The house in La Cañada is placed on a residential area very close to Valencia. Its plot is surrounded by existing vegetation and opened to its immediate surroundings.
Architect: Ramón Esteve Estudio
Location: Valencia, Spain
Area: 1,053 sq.m.
Project Manager: Luis Navarro
Project Team: Estefanía Pérez, Jacobo Mompó, Anna Boscà, María Parra
Building Engineer: Emilio Pérez, Carolina Tarazona
Landscaping: Gustavo Marina Paisajista
Constructor: CH Palau Construcciones
Photography: Mariela Apollonio
From the architect: A large number of pine trees and palm trees forms the background of the house. The origin of the project is the need of self-enclosed house, protected from the exterior but also fluid and opened to the depth of the garden.
The square-plan layout is pierced by several perforations with different aims. The first of them hollows out the heart of the house and opens its perimeter. Thus, it becomes a large central courtyard that gives access to the house like a Roman atrium. This courtyard fulfils three different uses: generating an access, organising the rooms and allowing their visual connection. A large sheet of water stands out in this space and makes it look wider by reflecting the internal façade of the house and the sky. Thus, entering the house becomes a changing, pleasant and harmonious promenade.
On the opposite side of the house, a large cantilever of white concrete frames the pool and the garden. This canopy has got two perforations to allow the entrance of sunlight. In the same veranda there are different living zones for summer or winter according to the sun exposure.
In order to highlight the horizontal character of the house, there is only a storey above the ground level. A great welcoming feeling is achieved because the house has got a really human scale. The service rooms are located on the basement storey, which gets light and ventilation through a sunken courtyard on the north façade.
Being the access of the house at its centre, the day rooms and the night rooms are separated in a very natural way. The interior of the house has been designed to be fluid and continuous. The furniture, such as the pass-through fireplace and the low cabinets, allows the visual connections between adjacent rooms. The different wings of the house are also visually connected through the central courtyard. The sensation of fluidity is enhanced by the use of minimalistic window frames that are embedded into the walls. The sliding panes are completely hidden into the walls, thus opening the house outwards and blurring its limits.

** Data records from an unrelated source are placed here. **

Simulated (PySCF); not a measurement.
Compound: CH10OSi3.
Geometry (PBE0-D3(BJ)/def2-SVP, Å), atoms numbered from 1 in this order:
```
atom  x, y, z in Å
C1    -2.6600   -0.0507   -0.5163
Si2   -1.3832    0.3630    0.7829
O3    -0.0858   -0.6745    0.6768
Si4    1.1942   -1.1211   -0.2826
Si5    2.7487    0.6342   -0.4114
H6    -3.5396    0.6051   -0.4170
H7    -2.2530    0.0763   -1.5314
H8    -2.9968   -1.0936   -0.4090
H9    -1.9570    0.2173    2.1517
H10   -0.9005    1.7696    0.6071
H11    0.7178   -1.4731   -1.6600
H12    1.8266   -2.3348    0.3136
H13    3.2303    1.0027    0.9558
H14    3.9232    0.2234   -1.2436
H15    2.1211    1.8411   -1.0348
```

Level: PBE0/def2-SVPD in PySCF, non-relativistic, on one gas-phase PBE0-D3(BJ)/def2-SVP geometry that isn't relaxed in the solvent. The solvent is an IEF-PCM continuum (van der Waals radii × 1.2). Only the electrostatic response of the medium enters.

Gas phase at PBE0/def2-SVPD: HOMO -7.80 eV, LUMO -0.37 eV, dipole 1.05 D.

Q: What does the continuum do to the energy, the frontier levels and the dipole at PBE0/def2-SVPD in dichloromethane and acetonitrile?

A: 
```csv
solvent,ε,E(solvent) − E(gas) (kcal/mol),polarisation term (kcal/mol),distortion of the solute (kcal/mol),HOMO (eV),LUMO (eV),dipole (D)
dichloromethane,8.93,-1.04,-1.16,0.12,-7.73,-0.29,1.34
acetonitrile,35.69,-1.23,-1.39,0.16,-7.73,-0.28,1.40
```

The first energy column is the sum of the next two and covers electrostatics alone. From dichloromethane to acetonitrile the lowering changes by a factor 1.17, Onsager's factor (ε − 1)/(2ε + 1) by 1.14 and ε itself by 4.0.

The enclosing walls are thick stonemasonry walls that protect the interior. The wide glass panes are protected by wooden slats that can be adjusted or slide into the walls. By this means, the sun exposure and the views from outside can be controlled. The canopy that frames the entrance and protects the veranda is made of white exposed concrete. This massive, texturized and sheltering skin encloses the internal spaces, where the white colour and the polished materials are the main features. The garden can be contemplated from a neutral canvas made of lacquered surfaces, smoked glasses and a pavement of trowelled concrete.